By Carl Delfeld
When visiting emerging and frontier countries, I’m always struck by the dominance of state-owned companies and powerful tycoons. The state and a handful of powerful families in each country seem to control everything from cellphones to breakfast cereals.
You need look no further than the richest tycoon in the world, Carlos Slim. His family-controlled businesses account for an astounding 34% of the entire Mexican stock exchange!
It seems a bit feudalistic to me, but this is a reality we must accept. Here are a few more examples from William Gamble’s new book, Investing in Emerging Markets: The Rules of the Game.
About 35% of Russia’s market is dominated by three enormous state-owned companies: Gazprom (OTC: OGZPY.PK), the world’s largest gas producer, Sberbank (OTC: SBRBF.PK), the largest Russian bank, and Rosneft (OTC: RNFTF.PK), the company that “inherited” the assets of Yukos.
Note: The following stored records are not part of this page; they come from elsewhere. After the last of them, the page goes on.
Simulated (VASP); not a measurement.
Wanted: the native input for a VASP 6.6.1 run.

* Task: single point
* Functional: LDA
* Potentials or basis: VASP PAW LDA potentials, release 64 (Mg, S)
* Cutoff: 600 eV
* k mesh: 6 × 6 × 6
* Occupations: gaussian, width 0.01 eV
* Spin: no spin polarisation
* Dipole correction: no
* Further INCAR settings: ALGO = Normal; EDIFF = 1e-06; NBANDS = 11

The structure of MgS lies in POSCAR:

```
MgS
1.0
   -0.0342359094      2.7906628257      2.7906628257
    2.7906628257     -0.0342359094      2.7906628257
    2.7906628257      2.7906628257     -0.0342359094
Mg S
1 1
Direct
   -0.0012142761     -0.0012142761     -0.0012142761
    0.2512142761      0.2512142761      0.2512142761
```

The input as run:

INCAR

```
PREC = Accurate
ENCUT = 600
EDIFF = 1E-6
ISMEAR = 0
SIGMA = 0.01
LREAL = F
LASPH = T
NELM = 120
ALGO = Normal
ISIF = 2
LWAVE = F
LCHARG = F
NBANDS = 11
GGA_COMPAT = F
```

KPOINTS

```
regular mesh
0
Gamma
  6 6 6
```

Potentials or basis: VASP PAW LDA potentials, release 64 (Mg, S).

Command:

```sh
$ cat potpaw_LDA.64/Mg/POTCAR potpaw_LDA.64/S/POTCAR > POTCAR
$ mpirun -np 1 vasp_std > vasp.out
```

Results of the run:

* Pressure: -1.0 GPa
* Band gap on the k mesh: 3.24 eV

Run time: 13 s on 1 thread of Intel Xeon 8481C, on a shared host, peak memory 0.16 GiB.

For China, its top five companies make up a bit less than 30% of the market: PetroChina (NYSE: PTR), ICBC (OTC: IDCBY.PK), Bank of China, China Construction Bank (OTC: CICHY.PK) and the Agricultural Bank of China (OTCPK:ACGBY).
The 179 listed companies in the Gulf are at least partially owned by 51 government entities. Governments controlled almost 30% of the region’s total market capitalization.
Finally, Brazil has the mining giant Vale (NYSE: VALE) dominating it stock market, but the combination of Vale and Petrobras (NYSE: PBR) (with sizable state ownership) make up 30% of the Bovespa alone. If you add the shares of Vale and Petrobras to the other three in the top five, which includes two banks, Itau Unibanco (NYSE: ITUB) and Bradesco (NYSE: BBD), and brewer, Ambev (NYSE: ABV), you end up with the most-concentrated stock market in the world, at 48%.
You can see that state-owned companies are overwhelmingly concentrated in either finance, or commodities such as oil.
Now let’s turn to big emerging market companies controlled by wealthy and well-connected families.
What strikes me here is that these tycoons inevitably target the simplest and most predictable of industries. The attraction is the dependable cash flows that come with investing in predictable industries like cement, banking, insurance, cellphones, retail and food.
Now, you may just want to invest in government-backed and tycoon-sponsored companies. After all, if you can’t beat them, join them, right?
Well, I think you can do even better by blending in some emerging market small caps if you have the stomach for a bit more volatility.
In the United States, small caps have proven to outperform large caps, and the same goes for emerging markets. During the rebound after the financial crisis from early 2009 to late 2010, the average annualized return of eight small-cap emerging market funds rocketed 82% – more than 20% higher than large-cap emerging markets.
While there are 20 small-cap emerging market funds on the market, one that just reopened to investors has been a favorite.
Matthews Asia Small Companies ((MUTF:MSMLX)) has outperformed since its launch in 2008 with an annual average return of 18.2%. You can see from the chart below that it has outperformed the big company standard bearer MSCI Emerging Market Index (NYSE: EEM) by a huge margin.
The companies in this fund are very different than EEM’s big financial and energy companies with 22% in consumer stocks and 17% in information technology. About 44% of the stocks in the fund have a market value between $1 billion and $5 billion with the balance under $1 billion.
Cover all the bases by blending in some emerging market small companies alongside the familiar giants.